(Click below to view the entire interview)
https://drive.google.com/file/d/1qUCvlaJ4VyTF5UdDbSRV3YqPGaufT3rr/view?pli=1
As a candidate for the Republican nomination for governor in Oklahoma, Chip Keating has some definite thoughts about energy.
Put him down as a supporter of data centers in the state, but Keating, in an interview with OK Energy Today, includes his support with an alternative plan to provide the power and needed water for the projects.
“And look, we can’t say no. Data centers, AI, those are, you
know, those are the same things. We can’t say no to it. What we need to say yes to is doing that, but doing it responsibly.”
He said data centers should not be powered on the state’s electric grid. So Keating has his own idea of how to power the data centers and where to locate them in the state.
” Let’s take them out to our wonderful, frankly, basins, whether it’s the Stack, Merge, Scoop, MidCon, the Arkoma. I mean, you name it. We’ve got unbelievable resource benches in place all over our state. Take these things out closest to the wellhead,” he said in response to a question about the impact of proposed data centers.
“Most of our electricity is generated from natural gas. Why don’t we do it right on the wellhead? And frankly, there’s a new gross
production tax opportunity. If we think about American ingenuity and doing things differently, there’s a new opportunity for a tax angle on our state that is a tax on the world, not on Oklahomans.”
Keating is a proponent of using natural gas to power the data centers rather than allowing them to get power from the grid.
“And so what I’ve told people, in no way, shape, or form would Chip Keating support doing this on grid and sticking it to the rate payers. There’s no way we should be doing that. Number two, what do every single well in Oklahoma produce? They produce water, and they produce salt water. So it’s not good water.
There’s technology today that exists that you can descale salt water that’s on loop systems out closest to the wellhead, and we can utilize that to cool these, whether they’re gel-cooled, watercooled, air-cooled, before we re-inject it through disposal wells. And I think there’s a real opportunity. You know, per MCF, the cheapest molecule of gas you’ll ever get is right at the
wellhead.”
Keating is also critical of the legislature for which he blamed in part the recent departures of the headquarters of Devon Energy and Expand Energy, two long-time Oklahoma City-based oil and gas companies.

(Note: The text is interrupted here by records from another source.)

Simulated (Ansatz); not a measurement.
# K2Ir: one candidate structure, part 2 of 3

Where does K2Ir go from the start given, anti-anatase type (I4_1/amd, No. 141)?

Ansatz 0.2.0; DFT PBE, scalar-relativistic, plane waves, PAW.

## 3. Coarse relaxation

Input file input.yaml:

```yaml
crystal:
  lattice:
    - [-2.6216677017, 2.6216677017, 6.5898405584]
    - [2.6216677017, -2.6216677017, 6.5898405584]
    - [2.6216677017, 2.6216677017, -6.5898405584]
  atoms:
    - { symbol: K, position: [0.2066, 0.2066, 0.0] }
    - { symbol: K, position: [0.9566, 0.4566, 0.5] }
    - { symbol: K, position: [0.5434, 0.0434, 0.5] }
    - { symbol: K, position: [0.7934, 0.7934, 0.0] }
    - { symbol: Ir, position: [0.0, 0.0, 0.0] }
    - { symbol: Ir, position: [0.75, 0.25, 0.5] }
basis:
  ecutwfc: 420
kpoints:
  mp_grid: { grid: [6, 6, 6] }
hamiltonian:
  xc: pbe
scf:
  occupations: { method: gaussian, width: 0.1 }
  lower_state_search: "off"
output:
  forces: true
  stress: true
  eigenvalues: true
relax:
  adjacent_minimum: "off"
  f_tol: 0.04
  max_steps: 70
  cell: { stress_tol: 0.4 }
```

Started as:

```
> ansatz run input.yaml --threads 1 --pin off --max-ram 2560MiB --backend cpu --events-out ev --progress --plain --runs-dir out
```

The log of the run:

“We should be the energy capital of the United States. And unfortunately, failed public policy and turning our backs on the energy companies in this great state. We see the outcome of that
with the departure of Chesapeake and Devon and no more.
We can’t do that. I won’t let that happen as our next governor,” he promised in the interview with OK Energy Today’s Jerry Bohnen.
Keating said the “writing was on the wall” with the two energy firms. He also agreed with the Petroleum Alliance of Oklahoma when it recently quoted an anonymous energy executive in Oklahoma who said the Houston skyline had been built on the backs of failed policies coming out of Oklahoma.
“Let that sink in. We should wake up, take note of it in reverse course. And we haven’t. And so as I think about the race for governor, I’m running against office hopping career politicians who, frankly, have been part of those failed policies that have run the biggest industry out of our state. And that’s not going to happen under a Keating administration,” continued Keating. He said the wrong decisions were made by the legislature going back to 2016 and 2017 when it “stuck revenue shortfalls to our energy industry.”
Keating says the state should consider reducing its gross production tax on oil and gas for existing energy companies in the state. He suggested it might encourage other companies to return to Oklahoma.
“As I think about where we were 60, 70 years ago, Bartlesville, Ponca City, Tulsa, Oklahoma City, we really were the energy capital of the United States. And unfortunately, we’ve just let it fall away and given it to Texas. And we’ve got to stop doing that.”